Northern Transportation Co. v. Davis

282 F. 209 | 2d Cir. | 1922

HOUGH, Circuit Judge,

(after stating the facts as above). Maersk’s pleading ascribes collision to conditions not supported by evidence, and on the evidence produced on her own behalf the steamer is condemned. By pleading, the Maersk put Wyoming, when first seen, “abaft her beam” and “off her starboard quarter”; thus apparently invoking the overtaking rule. The proof wholly fails to justify, either the assertion or inference.

We find that Maersk, heavily laden, arrived at Quarantine about 8 a. m., intending to anchor on Red Hook flats. After passing through the gap in the Narrows net, the steamer had still to be inspected by the customs; and to keep out of the way of a somewhat disabled ship, which was coming through the gap, the local pilot in charge of Maersk starboarded his helm and slowly went ahead. He only turned to port because, as he testified, it is “customary to turn a ship toward the wind.” The Maersk seems to us to have been “killing time,” while waiting for the customs cutter to appear.

To the northward of Maersk and southward of Wyoming’s anchorage lay the steamship Mitre, anchored, light, ánd very high out of the water, heading toward Staten Island, and lying (as her pilot says) “east and west.” Maersk’s starboard helm brought her along Mitre’s southerly side, close to the latter vessel, which obscured Maersk’s hull from observers to the northward. Near the Staten Island shore was another anchored vessel, and between that vessel and Mitre there was a passageway or channel about 700 feet wide, down which Wyoming, with her barges straight behind her, laid a course.

No one on the tug could see Maersk’s hull until either the latter passed out beyond Mitre, or Wyoming got far enough to the south to see along Mitre’s southerly side; but Maersk’s masts were seen moving over Mitre’s hull. The Maersk had no lookout forward, and the first to see Wyoming were the men on steamer’s bridge. The testimony from the steamer’s bridge is that when Wyoming was first seen she was “about 500 or 600 feet” distant. She would have been seen sooner, had there been a lookout stationed forward, and materially sooner, because the Maersk was proceeding very slowly. It is plain that, if the navigation rules applied to this situation, the vessels were on crossing courses and Wyoming was the privileged vessel.
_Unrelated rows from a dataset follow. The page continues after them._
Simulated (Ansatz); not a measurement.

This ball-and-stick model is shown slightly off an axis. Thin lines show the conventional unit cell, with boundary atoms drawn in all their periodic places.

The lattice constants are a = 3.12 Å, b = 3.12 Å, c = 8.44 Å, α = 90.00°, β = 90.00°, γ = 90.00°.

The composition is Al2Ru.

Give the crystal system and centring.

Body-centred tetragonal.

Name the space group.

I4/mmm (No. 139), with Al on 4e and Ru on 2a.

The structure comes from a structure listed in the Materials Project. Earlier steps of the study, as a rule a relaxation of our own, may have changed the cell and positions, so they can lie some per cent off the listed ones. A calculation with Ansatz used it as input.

In this situation Maersk blew, two whistles and Wyoming one. There is uncertainty as to how well the whistles were heard, but that is immaterial. The situation was plain, and the fact that Maersk did blow two whistles is evidence that the pilot recognized the burden upon his ship. The engine log of the Maersk shows:

*211■“9:50 a. m. Slow ahead. 9:52. Half speed. 9:55. Stop. 9:58. Slow, and then half speed. 10:04. Pull speed astern, and once more full speed astern.”

Collision happened at 10:05, and the engine log does not pretend to record fractions of a minute. Wyoming, having blown one whistle, kept to the starboard side of the opening between the Mitre and the other anchored vessel, and passed as cióse, to the latter as safety permitted; while Maersk, continuing under her starboard helm, changed her course sufficiently to produce a blow by the bluff of her own bow, instead of a collision at nearly' right angles.

These facts put Maersk in fault under any view of the case. The only question is whether Wyoming committed any error. There are but two faults that can be suggested: (1) That the case is one of

special circumstances; (2) it was a fault not to take the shortest path out of anchorage ground.

As to the first point, the general rule is that the steering and sailing regulations apply; special circumstances are the exception. In this case the Wyoming was laying a course, and, if the Maersk was not, it was her own fault, for there was nothing to prevent her so doing.

As to the second point, it is undoubted that all vessels must navigate with extreme care on anchorage ground. The Aller, 73 Fed. 875, 20 C. C. A. 79; The Riehl (D. C.) 241 Fed. 285. This duty was as incumbent on the Maersk as on the Wyoming; but it is not unlawful per se to go upon anchorage ground without the intent of anchoring, or to navigate across such ground. In the present instance Wyoming was obliged to choose (since she started on anchorage ground) between going eastwardly into the Main Ship Channel and going southerly a somewhat longer distance into the same channel. Her evidence is clear that, owing to the crowded condition of the anchorage and much shipping even in the channel, the best course was to go south through the lane to the westward of Mitre above described. It was navigation through very crowded waters at best. We think her choice was well made and her navigation careful.

The decrees below are modified, so as to place entire liability upon the Maersk. One bill of costs in this court to the Wyoming.